There have been a lot of nonsensical haverings uttered down the years.

I mean, the person who first trotted out the phrase "the grass is always greener on the other side of the fence" was talking complete cobblers. My neighbour's lawn is a ruddy disgrace.

Here at Gleneagles during Ryder Cup week, we've had an endless stream of blethers and banter, musings and mutterings. There's also been a fair bit of groaning and grumbling too. As Europe popped the corks and toasted their champagne golf at the conclusion of their 16½-11½ victory over the USA on Sunday night, the downbeat dudes from the other side of the Atlantic were raking over the debris of yet another dispiriting defeat.

And then Phil Mickelson lobbed in something of a grenade. His grim assessment of Tom Watson's captaincy certainly livened up the US post mortem and gave us salivating scribblers something juicy to get our teeth into.

Uncomfortable? The whole palaver was about as pleasant as sliding down a splintered banister in the scuddy.

Poor old Tom sat there, with a kind of awkward expression that was part grimace, part smiling resignation, part teeth-clenching fury, as Mickelson delivered a gushing appraisal of Paul Azinger's successful time at the US helm in 2008.

You could say it was fair enough. Big Phil was asked a question and he answered it. In a stage-managed sporting world where carefully constructed, inoffensive soundbites are spewed out in churning abundance, Mickelson at least gave his honest opinion of affairs. In the circumstances, however, it was not the environment for such scrutiny and the airing of dirty linen lacked class. Mickelson, sitting a few seats away from Watson, never actually criticised his skipper by name but his feelings were clear for all to see. It was what you might call an American civil war of words. There wasn't much civility, of course.

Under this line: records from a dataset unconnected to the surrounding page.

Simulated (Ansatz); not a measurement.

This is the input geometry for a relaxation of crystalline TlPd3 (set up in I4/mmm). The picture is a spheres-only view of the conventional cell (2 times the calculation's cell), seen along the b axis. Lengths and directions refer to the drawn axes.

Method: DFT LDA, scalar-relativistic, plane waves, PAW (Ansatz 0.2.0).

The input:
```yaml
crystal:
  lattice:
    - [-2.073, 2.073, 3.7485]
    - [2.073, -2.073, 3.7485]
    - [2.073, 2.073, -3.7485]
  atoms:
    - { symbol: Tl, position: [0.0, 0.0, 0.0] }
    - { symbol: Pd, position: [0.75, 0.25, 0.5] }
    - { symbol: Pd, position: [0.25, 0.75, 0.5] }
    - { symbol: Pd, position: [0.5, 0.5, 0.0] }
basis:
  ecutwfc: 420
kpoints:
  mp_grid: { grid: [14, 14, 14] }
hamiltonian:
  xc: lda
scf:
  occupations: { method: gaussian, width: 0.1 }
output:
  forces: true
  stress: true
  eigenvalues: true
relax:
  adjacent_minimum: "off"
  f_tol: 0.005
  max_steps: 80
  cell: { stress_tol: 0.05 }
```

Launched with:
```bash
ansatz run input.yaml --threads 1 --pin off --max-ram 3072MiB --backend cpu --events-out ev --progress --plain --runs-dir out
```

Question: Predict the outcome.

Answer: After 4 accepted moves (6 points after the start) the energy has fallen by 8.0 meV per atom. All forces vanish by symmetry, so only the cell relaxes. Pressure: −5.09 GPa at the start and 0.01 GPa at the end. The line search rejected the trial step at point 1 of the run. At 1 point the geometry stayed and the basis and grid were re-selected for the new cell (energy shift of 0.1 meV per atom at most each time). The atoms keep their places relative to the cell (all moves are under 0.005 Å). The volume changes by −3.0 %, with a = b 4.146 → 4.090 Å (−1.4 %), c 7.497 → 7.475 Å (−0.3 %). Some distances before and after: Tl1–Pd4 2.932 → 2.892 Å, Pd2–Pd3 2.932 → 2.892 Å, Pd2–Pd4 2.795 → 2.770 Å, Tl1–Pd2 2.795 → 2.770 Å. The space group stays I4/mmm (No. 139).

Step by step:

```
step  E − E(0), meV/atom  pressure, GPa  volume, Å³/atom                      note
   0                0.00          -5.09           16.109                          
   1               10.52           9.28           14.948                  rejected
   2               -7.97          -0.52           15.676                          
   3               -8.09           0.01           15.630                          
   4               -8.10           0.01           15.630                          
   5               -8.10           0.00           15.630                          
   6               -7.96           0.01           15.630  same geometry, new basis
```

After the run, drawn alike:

By the end of this frosty reception, both men came out of it looking bad. Mickelson's bitter condemnations of his captain had a good whiff of sour grapes about it, after he sat out of Saturday's play for the first time in a Ryder Cup career that stretches almost 20 years. Watson's increasing stubbornness, meanwhile, made the 65-year-old look out of touch with those around him.

Watson tried to brush it all off as a "difference of opinion" but, make no mistake, Mickelson had humiliated him. At least Mickelson didn't nip round behind him and pull his trousers down in public. He may as well have done, though.

Watching Watson, this golfing great, squirm as Mickelson calmly and coldly stuck the knife in and twisted it was an excruciating spectacle and a sad end to a tenure that had captured the imaginations of the golfing world with its air of dewy-eyed nostalgia. The reality was harsh and ended in acrimony.

Bernard Gallacher, who has experienced the fluctuating fortunes of the Ryder Cup captaincy, certainly had sympathy for Watson and questioned the time and the place of Mickelson's deconstruction. "It was the wrong moment to start a debrief," said Gallacher, who went head-to-head with Watson the last time the Kansas veteran was US captain in 1993.

"Nothing really works in the heat of the moment. They're all looking around to blame somebody and I think Phil will regret it in a few days. At the end of the day, the players weren't good enough. That showed in the foursomes, when they lost both sessions heavily - and lost the Ryder Cup. Everybody wants to pull apart every decision when you're a losing captain, I know all about that. But the Americans lost it on the course. The players lost it, simple as that."

Watson was coming from the old-school and, as Gallacher said: "Tom can't understand why his team just don't go out and play."

All the talk about Azinger's 'pod system' clearly irked Watson and Mickelson should perhaps remember that, without these 'pods', the USA took a 10-6 lead into the last day of the 2012 match at Medinah under the captaincy of Davis Love III. Even then, they still managed to lose.

The Watson experiment in 2014 failed but the perception of him, as a cherished figure who has provided the game with many of its finest moments, should not be sullied. The stains from this stooshie will cling stubbornly to Mickelson. At some point in the next decade, there is a good chance he will become a Ryder Cup captain himself. Perhaps his words the other night will come back to haunt him one of these days.